Apple released a new Macbook Air in March of 2020 and on paper, it seems to check all the right boxes. Notable features include a much better scissor-switch keyboard (compared to the butterfly switches), and the ability to configure a quad-core CPU for only $100 extra over the base model, which now starts at $999.
So what’s not to like?
There’s just one problem with the 2020 MacBook Air: fan noise and high temps. Ok, maybe you can count that as 2 problems.
According to tech reviewers, even doing something as simple as watching a YouTube video can trigger the CPU to run at 100 degrees Celsius and extremely loud fans. The culprit? A CPU heatsink that doesn’t seem to be connected to the exhaust fan with heat pipes in order to actively cool it. Shocking, isn’t it?
The result is a potentially powerful laptop that can only display its chops for short bursts. But more importantly, the issue is excessive fan noise while doing even normal everyday tasks that shouldn’t be generating such fan noise.
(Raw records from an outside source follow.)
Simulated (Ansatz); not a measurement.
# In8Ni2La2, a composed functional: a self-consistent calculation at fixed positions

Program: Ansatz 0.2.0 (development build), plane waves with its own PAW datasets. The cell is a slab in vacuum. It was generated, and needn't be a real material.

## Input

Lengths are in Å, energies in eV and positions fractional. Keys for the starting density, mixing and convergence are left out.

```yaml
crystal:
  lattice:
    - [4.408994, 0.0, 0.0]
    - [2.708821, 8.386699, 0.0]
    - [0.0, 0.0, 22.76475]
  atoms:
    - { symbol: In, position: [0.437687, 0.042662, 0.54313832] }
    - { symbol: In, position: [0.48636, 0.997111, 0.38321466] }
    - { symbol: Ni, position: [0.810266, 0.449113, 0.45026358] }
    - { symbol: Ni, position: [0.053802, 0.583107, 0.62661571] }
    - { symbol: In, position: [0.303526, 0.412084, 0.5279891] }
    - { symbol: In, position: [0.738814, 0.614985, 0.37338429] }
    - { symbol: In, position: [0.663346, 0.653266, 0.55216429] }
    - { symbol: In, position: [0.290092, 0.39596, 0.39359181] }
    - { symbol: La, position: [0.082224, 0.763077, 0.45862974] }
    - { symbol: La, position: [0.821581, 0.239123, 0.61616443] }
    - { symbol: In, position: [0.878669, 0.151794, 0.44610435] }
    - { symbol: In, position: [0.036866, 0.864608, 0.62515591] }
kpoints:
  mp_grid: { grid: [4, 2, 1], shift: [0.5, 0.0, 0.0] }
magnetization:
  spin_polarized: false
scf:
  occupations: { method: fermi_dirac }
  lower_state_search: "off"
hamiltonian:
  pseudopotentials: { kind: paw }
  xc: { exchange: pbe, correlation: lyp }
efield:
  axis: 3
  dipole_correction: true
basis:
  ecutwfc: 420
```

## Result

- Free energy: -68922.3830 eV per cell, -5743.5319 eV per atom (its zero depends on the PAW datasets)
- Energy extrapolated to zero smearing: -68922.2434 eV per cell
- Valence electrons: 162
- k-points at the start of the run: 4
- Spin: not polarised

There are reports that you can use a tool to turn off Turbo Boost in order to keep the CPU running slower and thus not get too hot or invoke excessive fan speeds. That may be all well and good, but having to gimp the system means you aren’t getting what you paid for.
Is There An Alternative?
Yes, in fact there is! Later this year (as soon as May possibly), Apple is rumored to refresh the 13" Macbook Pro, potentially with a new 14" model that has some design cues and feature upgrades similar to the 16" Macbook Pro released last year in 2019. We can expect:
- Similar scissor-switch keyboards as the 16" MacBook Pro and 2020 MacBook Air
- Higher resolution and better color screen vs. the MacBook Air
- Slightly heavier, but much more powerful than the MacBook Air
Unlike the Macbook Air, the MacBook Pro generally has superior thermal management, which means you will actually be able to use the power you pay for, and not have to deal with excessive fan noise while performing simpler daily tasks like watching videos.
This is all conjecture, but at this point I would wait to see what the new 2020 MacBook Pro refresh brings if you are in the market for a new Apple notebook computer.